Remember when people gave and received actual gifts? Today, presents often come in the form of plastic rather than wrapped up in ribbons and bows. More than 80% of Americans have received a gift card from someone and 76% have bestowed one, according to a new Bankrate survey.
Lavishing loved ones with gift cards is easy and convenient, and receiving them is nearly as good as getting cold, hard cash. But not all gift cards are created equal. Though consumer protections enacted in recent years have cut down on fees and increased the amount of time you have to use a card, these popular presents still have some quirks gift givers (and receivers) need to watch out for.
While only 4% gift cards from retailers come with fees, nearly all general-purpose cards (those you can use at any store) charge fees, according to Bankrate’s survey of 60 widely used cards. You’ll pay between $3.95 and $6.95 when you buy one of these cards, on top of whatever value is loaded onto the card. Some also come with inactivity fees and charges for replacing a lost card. A lost U.S. Bank Visa gift card will cost $15 to replace, for example, an amount that’s deducted from the card balance.
Card issuers are required to provide information about fees and expiration on the label, and it’s wise to give that fine print a quick scan before you buy. “If you can’t find the information you’re looking for there, the packaging will also have a contact number you can call or a website you can go to get more information,” Claes Bell, CFA, a banking analyst with Bankrate.com, said. Bankrate also offers an online tool for comparing gift cards.
Also worth looking into are a card’s security features, especially considering how frequently gift cards go missing. Forty percent of millennials say they’ve lost a card before using the entire balance, Bankrate reported. About $1 billion in gift cards went unused in 2014, according to CardHub.com.
Disorganized or unlucky consumers may still be able to use their cards, though. Three-quarters of cards now offer some kind of loss protection, though this perk is much more common on e-cards than physical cards. In addition, half of cards now come with the option to set a security code, which can keep a card’s balance safe it it’s lost or stolen.
If you misplace a card without those safeguards, getting your money back may be tricky. “Some cards may allow consumers to get a new card issued if they can produce a proof of purchase and the gift card number,” Bell said. If that’s not an option, you may be out of luck. (In other words, do your friend a favor and include the receipt in the envelope.)
When shopping for gift cards, make sure you only go through trustworthy sellers. Buying gift cards in a store is usually safe, but the Better Business Bureau does suggest checking to make sure the card hasn’t been tampered with (a visible PIN is a bad sign). Thieves might scan numbers of the cards on the rack and then drain the funds once they’ve been activated, according to the AARP.

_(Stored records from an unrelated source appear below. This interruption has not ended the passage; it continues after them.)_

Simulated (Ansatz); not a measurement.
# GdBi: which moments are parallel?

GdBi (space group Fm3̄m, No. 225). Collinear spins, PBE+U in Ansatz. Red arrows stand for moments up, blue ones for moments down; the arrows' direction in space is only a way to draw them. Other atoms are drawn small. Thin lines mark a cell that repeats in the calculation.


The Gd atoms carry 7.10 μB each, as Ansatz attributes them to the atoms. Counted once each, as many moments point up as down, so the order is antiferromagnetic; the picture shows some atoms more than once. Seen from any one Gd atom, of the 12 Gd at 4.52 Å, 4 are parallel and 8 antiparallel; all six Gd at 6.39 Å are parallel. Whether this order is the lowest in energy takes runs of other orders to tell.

Bargain hunters looking for discounted gift cards on sites like eBay buy at their own risk, the FTC warns. Using a gift card broker like Raise or Card Cash instead may be safer, since those sites promise to guarantee the value of the cards you buy for a certain amount of time after purchase. (You can also use these sites to get rid of your own unwanted gift cards). When buying cards, be wary of stores that are in financial trouble. If the chain goes bust, the gift card could be worthless, as the people holding $210 million in gift cards from Borders found out to their dismay.
One thing that gift card buyers and sellers don’t have to worry about is losing the value of a gift card due to expiration. That’s largely a thing of the past, thanks to Federal Trade Commission rules that protect the balance for five years after purchase. Only 8% of cards Bankrate looked at expired, and in some cases the use-by date only applied to the card itself, not the money on the card.
Nonetheless, the best move when you find a gift card in your stocking is to go shopping, promptly.
“The safest course of action is to treat gift cards like cash and spend them as soon as possible,” Bell said.